COLUMBUS, Ohio (AP) — A conservative podcaster who embraces former President Donald Trump’s discredited claims of a stolen 2020 election should be tossed from Ohio’s fall ballot, where she is seeking to become the state elections chief, an Ohio justice recommended Friday.
Terpsehore “Tore” Maras vowed to appeal, if the recommendation is upheld.
“This is just another way to stymy the voices that don’t fit into the neat boxes,” Maras told The Associated Press outside of her hearing Thursday.
Retired Ohio Supreme Court Justice Terrence O’Donnell made his determination against Maras on Friday, a day after an hourslong protest hearing on challenges to dozens of the signatures that had qualified her for the ballot last month, as well her decision to become an independent after failing to make the ballot as a Republican.
O’Donnell determined that 18 of 35 challenged signatures were invalid, enough to take Maras below the 5,000 required.
O’Donnell’s recommendation goes back to Republican Secretary of State Frank LaRose’s office for a final ruling. O’Donnell had been selected to hear the case because LaRose is Maras’ would-be opponent, a LaRose spokesperson said. A LaRose deputy has been handling decision related to her candidacy for the same reason.

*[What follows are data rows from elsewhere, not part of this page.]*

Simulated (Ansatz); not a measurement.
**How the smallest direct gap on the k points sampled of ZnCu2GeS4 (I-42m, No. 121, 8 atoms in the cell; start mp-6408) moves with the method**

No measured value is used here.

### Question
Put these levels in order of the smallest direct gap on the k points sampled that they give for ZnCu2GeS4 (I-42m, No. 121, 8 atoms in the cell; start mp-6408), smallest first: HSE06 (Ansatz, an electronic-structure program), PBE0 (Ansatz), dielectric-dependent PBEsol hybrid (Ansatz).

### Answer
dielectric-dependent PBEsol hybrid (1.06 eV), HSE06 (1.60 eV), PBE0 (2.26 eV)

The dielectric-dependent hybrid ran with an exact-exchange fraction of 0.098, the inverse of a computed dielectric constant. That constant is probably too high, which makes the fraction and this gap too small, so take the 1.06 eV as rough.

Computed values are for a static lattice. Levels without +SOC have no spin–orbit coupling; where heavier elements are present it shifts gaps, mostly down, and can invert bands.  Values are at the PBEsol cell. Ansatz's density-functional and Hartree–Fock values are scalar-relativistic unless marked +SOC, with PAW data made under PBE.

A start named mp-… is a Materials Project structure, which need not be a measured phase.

“We appreciate Justice O’Donnell’s work and service on this matter, and our team is currently reviewing his recommendation,” spokesperson Rob Nichols said.
Ohio Republican Party Executive Director Justin Bis brought the protest against Maras in his capacity as an Ohio voter. It comes in a year when dozens of mainstream GOP secretary of state candidates have faced challenges from deniers of the 2020 presidential result who seek to take over election administration.
Maras questions the legitimacy of the 2020 election and has promoted the QAnon conspiracy theory on her podcast, “Tore Says.” Her platform for secretary of state includes scrapping all voting machines and returning to exclusively paper ballots, according to her website.
O’Donnell’s ruling was only the latest in Maras’ rocky effort to make Ohio’s ballot.
LaRose certified her candidacy as an independent July 19. His office determined, based on reviews by county boards of elections, that she had submitted 5,010 valid signatures, 10 more than required. The complaint by the state Republican Party executive director alleged dozens were actually invalid.
Before Maras launched her campaign as an independent, LaRose’s office listed her among candidates back in February who had met the filing deadline to run in May’s Republican primary. But, days later, it said her petitions had fallen short by about half the 1,000 signatures needed and she didn’t qualify.
Maras had challenged that decision in court and lost.
LaRose ultimately won the Republican nomination in May over former state Rep. John Adams, who also questions the results of the 2020 election. In addition to Maras, LaRose faces Democrat Chelsea Clark, a suburban Cincinnati city council member and businesswoman, this fall.